The Economic Consequences of the Rise in Capital Flows
This project will analyze the origins and consequences of capital allocation across countries. There are four broader impacts of this work. First, the project aims to develop new economic frameworks for the determination of international capital flows. Second, the project aims to provide summary statistics and other usable information from a comprehensive dataset on international security holdings at the firm and investor level. Third, the project will disseminate its findings to policy makers and the academic community through papers, reports, presentations in conferences and seminars, and writings in online blogs. Fourth, the project will train graduate students in the field of international finance and macroeconomics.

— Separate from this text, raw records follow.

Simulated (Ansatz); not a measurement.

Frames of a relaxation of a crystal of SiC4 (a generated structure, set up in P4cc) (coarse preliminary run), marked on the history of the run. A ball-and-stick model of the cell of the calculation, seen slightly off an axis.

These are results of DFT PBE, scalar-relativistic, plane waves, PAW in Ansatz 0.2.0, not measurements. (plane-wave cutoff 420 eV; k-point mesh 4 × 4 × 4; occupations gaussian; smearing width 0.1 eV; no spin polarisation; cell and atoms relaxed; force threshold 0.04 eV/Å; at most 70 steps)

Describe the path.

While great progress has been made in understanding capital flows using aggregated data, our project aims to use more disaggregated data from the Federal Reserve System in order to provide further insights on the motives, channels, and distortions that affect the map of capital flows. We will use the disaggregated data to inform and further develop economic theories of the joint determination of asset prices, exchange rates, and capital flows. An innovation of the project will be the use of the disaggregated nature of data to match security-level information with data on investor characteristics and firm-level balance sheet data. The dataset will paint a more comprehensive picture of the global asset holdings of U.S. investors and foreign U.S. liabilities and analyze more systematically the implications of increased capital flows for global financial markets. It is important to relate asset holdings to individual characteristics given the large heterogeneity of investors in terms of investment strategies, business models, and asset demand elasticities and the large heterogeneity of firms participating in international financial markets in terms of size, exporting, tangible and intangible investment, pricing, and production structure.